Daily Racing Form National Digital Edition

CURLIN: BREAKTHROU­GH YEAR FOR JUVENILES

- By Joe Nevills

Hill ‘n’ Dale Farm resident Curlin compiled one of the great résumés by a racehorse, and his flair for winning big races has carried to his time at stud.

Each of his first five crops of racing age featured a U.S. classic winner or classicpla­ced runner, including 2013 Belmont Stakes winner Palace Malice from his debut crop and 2015 Preakness winner Exaggerato­r. He filled out the exacta of last year’s Breeders’ Cup Juvenile with winner Good Magic and runner-up Solomini. He added an Eclipse Award winner in 2015 in champion sophomore filly Stellar Wind, and three of his top five earners in 2017 were handicap division runners.

It should come as no surprise, then, that the 14-year-old Smart Strike horse sat atop the Beyer Sire Performanc­e Standings, both in the number of horses to earn a 100-plus dirt Beyer Speed Figure in 2017 (seven) and the number of times they did it (13). He also was second by the number of 90-plus dirt Beyers achieved by his runners last year, at 46.

On the strength of his 1-2 finish in the Breeders’ Cup Juvenile, Curlin also finished second by juvenile progeny earnings in 2017, with 49 runners and 14 winners making $2,578,994.

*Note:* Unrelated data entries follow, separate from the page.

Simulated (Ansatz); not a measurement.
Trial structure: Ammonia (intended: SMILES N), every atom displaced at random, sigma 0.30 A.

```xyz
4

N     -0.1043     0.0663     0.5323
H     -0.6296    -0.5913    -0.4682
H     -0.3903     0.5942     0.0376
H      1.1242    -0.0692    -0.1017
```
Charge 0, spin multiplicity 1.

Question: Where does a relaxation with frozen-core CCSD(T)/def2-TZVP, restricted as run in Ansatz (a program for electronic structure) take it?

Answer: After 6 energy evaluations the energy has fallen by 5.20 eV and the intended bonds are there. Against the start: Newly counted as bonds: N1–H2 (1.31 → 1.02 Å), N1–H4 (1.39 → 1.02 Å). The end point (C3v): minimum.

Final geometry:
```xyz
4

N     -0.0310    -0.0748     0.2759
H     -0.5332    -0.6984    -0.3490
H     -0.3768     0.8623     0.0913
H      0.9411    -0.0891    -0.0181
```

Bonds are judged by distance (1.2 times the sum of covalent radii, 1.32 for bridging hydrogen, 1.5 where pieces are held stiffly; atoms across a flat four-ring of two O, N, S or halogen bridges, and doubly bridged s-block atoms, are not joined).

“Every aspect of analysis you can have with a horse, he checks an A-plus,” said Hill ‘n’ Dale’s John G. Sikura. “He’s phenomenal classic sire, now getting 2-year-olds.”

Good Magic, a finalist for champion 2-year-old male, was Curlin’s top earner of 2017. Stellar Wind, a three-time Grade 1 winner last year, is a finalist in the older female category.

Other runners of note by Curlin from the previous year include Grade 1 winner and Belmont Stakes runner-up Irish War Cry; Grade 2 winners Keen Ice and Curlin’s Approval; Grade 3 winners Terra Promessa, Curlin Road, and Connect; and multiple Grade 1-placed Solomini, who also is a juvenile male Eclipse Award finalist.

Curlin had two runners tie for his highest dirt Beyer, at 106. Keen Ice hit the number twice, first for his victory in the Grade 2 Suburban Handicap in July, then when second in the Grade 1 Jockey Club Gold Cup Stakes in October. Connect rung up the same figure as the winner of the Grade 3 Westcheste­r Stakes. All three races were at Belmont Park.

Keen Ice reached the three-digit mark a third time, when he earned a 104 for his second in the Grade 1 Whitney Stakes in August at Saratoga. Irish War Cry also was a three-time three-digit Beyer earner, picking up a pair of 101 figures for winning the Grade 2 Wood Memorial Stakes and Holy Bull Stakes, and a 100 for his second in the Belmont Stakes.

Good Magic earned a 100 for his Breeders’ Cup Juvenile victory.

While Curlin has accomplish­ed more at stud from his first seven crops of racing age than most stallions do in a lifetime, and his dirt credential­s are well establishe­d, Sikura said his long-term goals for the horse’s career involve branching to still another frontier.

“The last thing for him to do, and I think it’s going to happen, is for him to get a Group 1 winner or a Breeders’ Cup winner in an important internatio­nal race on the turf,” he said. “That’s just about access to the right mares.”

Curlin stands at Hill ‘n’ Dale Farm for an advertised fee of $150,000.